Everyone was sickened by the George Floyd killing. Horrible and inexcusable. But everything that followed was overdone.

There is no epidemic of cops killing unarmed people.


Empirical evidence (data) and anecdotal evidence (stories) carry unequal weight with equal parties and should be considered by all, together and in context.


Data can be manipulated, but it is generally just the cold hard facts. Stories are emotional and always elicit a response: fear, humor, anger, empathy or sympathy.


In the current climate I am compelled to qualify my statements. I have never been a victim of racism. I can empathize, but I cannot sympathize. Empathy means I can understand how racism must feel to you, but sympathy is knowing it first-hand and I don’t. Racism is dehumanizing, and I have never had to stand for that.
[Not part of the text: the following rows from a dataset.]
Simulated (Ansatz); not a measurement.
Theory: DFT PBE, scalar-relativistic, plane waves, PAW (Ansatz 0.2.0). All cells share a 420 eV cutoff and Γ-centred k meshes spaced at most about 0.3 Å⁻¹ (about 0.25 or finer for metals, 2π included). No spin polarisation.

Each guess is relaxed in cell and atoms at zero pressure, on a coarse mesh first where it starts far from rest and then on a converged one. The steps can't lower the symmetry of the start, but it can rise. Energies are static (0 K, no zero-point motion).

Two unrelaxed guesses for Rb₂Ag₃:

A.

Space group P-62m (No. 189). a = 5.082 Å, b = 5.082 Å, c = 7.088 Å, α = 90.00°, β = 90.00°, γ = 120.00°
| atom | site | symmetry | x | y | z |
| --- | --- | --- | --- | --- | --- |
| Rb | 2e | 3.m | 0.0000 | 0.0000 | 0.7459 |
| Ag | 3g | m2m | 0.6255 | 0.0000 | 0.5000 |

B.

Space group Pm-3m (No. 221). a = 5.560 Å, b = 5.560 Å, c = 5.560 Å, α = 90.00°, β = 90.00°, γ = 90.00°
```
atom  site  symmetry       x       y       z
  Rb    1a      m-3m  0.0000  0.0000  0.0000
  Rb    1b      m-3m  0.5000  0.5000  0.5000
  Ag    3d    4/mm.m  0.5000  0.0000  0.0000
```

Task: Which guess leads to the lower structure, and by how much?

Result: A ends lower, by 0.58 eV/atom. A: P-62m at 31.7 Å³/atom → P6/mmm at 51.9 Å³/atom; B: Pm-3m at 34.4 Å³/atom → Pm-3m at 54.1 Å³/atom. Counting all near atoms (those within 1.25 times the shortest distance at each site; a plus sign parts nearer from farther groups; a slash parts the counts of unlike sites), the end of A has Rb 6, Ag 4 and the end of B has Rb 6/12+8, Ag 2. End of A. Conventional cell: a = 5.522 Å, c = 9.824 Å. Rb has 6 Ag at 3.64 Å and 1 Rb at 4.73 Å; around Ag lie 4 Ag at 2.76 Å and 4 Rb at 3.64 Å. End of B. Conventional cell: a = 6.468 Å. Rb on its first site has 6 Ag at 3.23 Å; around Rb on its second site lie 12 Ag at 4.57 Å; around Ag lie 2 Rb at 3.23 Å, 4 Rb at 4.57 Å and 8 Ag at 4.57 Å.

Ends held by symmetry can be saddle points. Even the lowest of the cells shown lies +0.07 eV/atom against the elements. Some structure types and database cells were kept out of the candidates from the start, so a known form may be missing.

Empathy requires thinking about the uncomfortable and putting yourself in the others’ shoes as much as possible. Sympathy requires self-control.


Data matter. There are about 50 million civilian encounters recorded with police each year. Of that, police use firearms with a fatal result about 1,000 times. That is about one in 50,000 encounters. For your benefit, I am against the cops shooting anyone at all, but we are a gun society. That won’t change.


Of that 1,000 fatal encounters, over 90% were with civilians who were armed or attempted deadly force. The data states that 56 unarmed people were killed by police last year. Depending upon the source (mine is the Washington Post through a Better Angels podcast), fifteen were African American.


One is too many, in the first place. All Black lives are sacred. It is also 56 too many.


That is the same probability as getting hit by lightning. One in over 17 million.


The point is that there is no epidemic of police shooting unarmed black people. Yes, the ratios are not proportionate to the respective demographic population, and it is probably unarguable that cops tend to be more physical when encountering a black person.


Here’s a stat. A cop is shot every day.


The police have a monopoly on legal violence. They are not the problem. Yes, everyone supports enhanced training and background checks. Policy must be addressed and improved upon every day, for that is what managerial leadership is all about. Good policing moves with the community while also observing a rigid adherence to the law.


A police chief said a few weeks ago on TV that culture eats policy for breakfast. That's wisdom, and quite an uphill climb.


Not all cops are perfect, but not all cops are criminals. The overwhelming majority are hard working neighbors. I cannot imagine the stress these servants of the people are under.


Personally, most of my contact with law enforcement has not been positive. I don’t care for arrogance unless it’s mine. I do know two things about cops: first, they are wary of every contact with people, constantly keeping their head on a swivel. This is very easy to observe. Second, they really don’t like being touched. That’s my safety tip for the day.


But if I need one, you bet I’m gonna call one. As an aside, everyone should have the local police non-emergency number on their phone. If you observe something non-threatening but important (stray dog, kids drinking beer in a parking lot, a guy trying locked car doors) call the non-emergency line. The first thing they will ask, several times, is if there is a weapon involved. Trust me.


Empirical evidence, the data, does not support all cops being bad. They are overworked, underpaid, and generally unloved. You know, like teachers.


But the anecdotal evidence must be weighed and respected. Friends tell me of their encounters with police and I cringe at the thought of rogue police having a bad moment while making an innocent person’s life worse, perhaps irretrievably.


We are all imperfect.


I heard on a podcast an analogy comparing training for police as opposed to a pastry chef. The police academy in New York City is six months long, while the pastry school is eight months. An interesting stat, but out of context. The police academy is paid by taxpayer dollars. The pastry student is paying his tuition to the school.


Does anyone think that a 4-year college education makes those students smarter? Wait ‘til that bubble bursts.